INDReporter

Is Louisiana's coast worth saving?

by Heather Miller

Gov. Bobby Jindal's 50 year, $50 billion plan to address land loss in Louisiana has drawn both praise and criticism from the science community.

BP fines, offshore drilling royalties and "other" funding sources are the key ingredients for a $50 billion recipe to save Louisiana's coast.

According to ABC News, Gov. Bobby Jindal has unveiled a "bold plan" to stop coastal erosion over the next 50 years and build new levee systems in and around the coastal cities of Lake Charles, Houma, Slidell, Morgan City, New Iberia and Abbeville.

Also included in the proposal is a plan to add new land to the coast, a task that entails opening up Atchafalaya Basin and Mississippi River diversions to carry sediment into the eroding marshland.

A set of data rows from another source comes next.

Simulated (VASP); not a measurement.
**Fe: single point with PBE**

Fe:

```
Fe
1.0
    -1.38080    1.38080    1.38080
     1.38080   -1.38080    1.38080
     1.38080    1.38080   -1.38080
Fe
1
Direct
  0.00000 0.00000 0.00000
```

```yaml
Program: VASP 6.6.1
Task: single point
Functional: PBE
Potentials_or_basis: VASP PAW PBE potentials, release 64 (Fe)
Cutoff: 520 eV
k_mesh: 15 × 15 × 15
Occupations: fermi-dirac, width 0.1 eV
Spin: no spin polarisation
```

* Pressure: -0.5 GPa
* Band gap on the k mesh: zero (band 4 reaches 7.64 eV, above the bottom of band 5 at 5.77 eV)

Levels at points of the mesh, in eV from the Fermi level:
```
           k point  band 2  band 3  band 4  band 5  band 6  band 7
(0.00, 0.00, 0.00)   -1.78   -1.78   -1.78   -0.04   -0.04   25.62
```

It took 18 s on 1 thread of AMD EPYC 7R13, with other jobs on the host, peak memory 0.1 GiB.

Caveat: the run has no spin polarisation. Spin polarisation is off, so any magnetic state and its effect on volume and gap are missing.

But some scientists are questioning whether the coast is "worth saving," with one LSU professor accusing Jindal of "putting people in harm's way:"

"We have threats that are so politically unpalatable to deal with that we create mythologies to reassure the public that we are properly managing those threats," [LSU science and public health professor Edward P. Richards] said. "What should be seriously debated is whether there should be any levees built anywhere or whether we should let the coast naturally shrink and move inland."

Since the 1930s, the state's coast has lost about 1,900 square miles, an area larger than Rhode Island. Louisiana's delta, created by the Mississippi River, has been falling apart because of levees on the Mississippi, oil drilling and other causes.

Since the 1990s, the federal and state governments have spent hundreds of millions of dollars on coastal restoration, but those efforts have been unable to stop land loss and the White House has backed plans for a much more aggressive program to save coastal Louisiana from disappearing.

Optimistically, the plan if carried out foresees an end to land loss in 30 years and creating up to 859 square miles of land over the next fiveĀ  decades. If nothing is done to stem the rising seas and land loss, the plan predicts the state would lose 1,756 square miles over that time.